Traders temper euro zone rate hike bets as ECB grapples with Iran war impact

BY Reuters | ECONOMIC | 11:28 AM EDT

(Updates with further comment and context)

* Markets slightly trim 2026 ECB rate hike bets

* ECB leaves rates unchanged, flags trade-offs

* Rate-sensitive bond yields fall as oil drops

By Harry Robertson and Amanda Cooper

LONDON, April 30 (Reuters) - Traders on Thursday slightly tempered their bets that the European Central Bank will hike interest rates three times this year, after policymakers flagged the trade-off between rising inflation and the hit to growth from higher energy prices. The ECB held rates at 2%, with President Christine Lagarde saying officials were conscious of the risks to the economy from the war but had also debated a hike at length.

Two sources close to the discussion later told Reuters the ECB is likely to raise interest rates at least twice, starting in June. Government bond yields across the bloc dipped after the decision as traders trimmed their wagers on rate hikes this year. Money markets now price in a roughly 88% chance of a quarter-point hike in June, having fully priced in such a move earlier on Thursday.

They expected around 72 basis points of hikes by year-end, indicating they were no longer certain the ECB would execute three 25-bp increases this year.

"Clearly they (ECB policymakers) want to keep their options open so that they can remain data dependent and have time until the next meeting to see how inflation develops," said Jill Hirzel, senior investment specialist at Insight Investment.

"They've got just the inflation mandate, but they consider the impact on growth as well," Hirzel said, adding that she leans towards expecting two rate hikes this year.

Two-year German bond yields, sensitive to ECB rate expectations, were last down 7 bps at 2.65%.

A fall in oil prices from a four-year high helped drag yields lower - as did data from earlier in the session showing that the euro zone economy barely grew in the first quarter.

The tepid growth underscores how vulnerable Europe, a major importer of oil and gas, is to rising energy prices and the tricky situation facing the ECB.

Germany's IMK institute sees a 34% chance the bloc's largest economy slips into recession in the second quarter, up from 12% in March.

MARKETS VOLATILE AS WAR CLOUDS OUTLOOK

Markets are grappling with a fast-moving situation and expectations have swung wildly.

Two weeks ago, oil prices were down significantly in the wake of the April 8 ceasefire and traders sharply reduced ECB rate-hike bets, only for them to ramp up again over the last week.

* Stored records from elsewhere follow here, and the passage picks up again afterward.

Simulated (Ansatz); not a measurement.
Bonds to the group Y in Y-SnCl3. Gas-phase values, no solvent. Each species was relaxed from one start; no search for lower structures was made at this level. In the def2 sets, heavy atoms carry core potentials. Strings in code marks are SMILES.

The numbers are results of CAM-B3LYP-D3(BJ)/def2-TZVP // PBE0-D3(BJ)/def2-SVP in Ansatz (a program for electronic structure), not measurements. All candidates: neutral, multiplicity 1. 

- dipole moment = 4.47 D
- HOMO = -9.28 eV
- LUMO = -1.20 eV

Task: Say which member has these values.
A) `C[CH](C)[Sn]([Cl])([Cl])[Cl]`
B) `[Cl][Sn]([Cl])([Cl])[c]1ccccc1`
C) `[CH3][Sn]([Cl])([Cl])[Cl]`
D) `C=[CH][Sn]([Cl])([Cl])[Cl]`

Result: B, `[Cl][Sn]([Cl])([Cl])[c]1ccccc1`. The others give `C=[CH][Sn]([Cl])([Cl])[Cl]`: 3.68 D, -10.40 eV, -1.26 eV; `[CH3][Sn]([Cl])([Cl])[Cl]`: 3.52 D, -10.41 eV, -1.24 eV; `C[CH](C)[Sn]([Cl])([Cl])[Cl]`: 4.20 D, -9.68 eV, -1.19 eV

Just on Thursday, benchmark Brent crude oil prices rose to their highest since 2022 at $126.41 before falling sharply to $114.

"It's difficult for central bankers," said Joost van Leenders, senior investment strategist at Van Lanschot Kempen, adding that he thinks pricing of three hikes from the ECB this year "is a bit aggressive".

The Bank of England on Thursday held rates at 3.75% but British bond yields fell as traders also detected a slight reticence to raise rates. The U.S. Federal Reserve kept rates steady on Wednesday.

"These central banks are buying time to understand how long the conflict goes on (and) the oil price remains persistently high, and possibly gathering information at any level on possible second-round effects," said Alessia Berardi, head of global macroeconomics at the Amundi Investment Institute.

The euro fell very slightly after the ECB's decision, but then climbed to trade 0.5% higher at $1.173. European stocks extended their gains and rallied 1.3%.

Pictet Asset Management lead economist Nikolay Markov said his firm expects the ECB to raise rates twice this year.

Yet he also said that a longer-than-expected closure of the key Strait of Hormuz and a sustained rise in oil to $150 a barrel could push euro zone inflation to 6%, double its rate in April.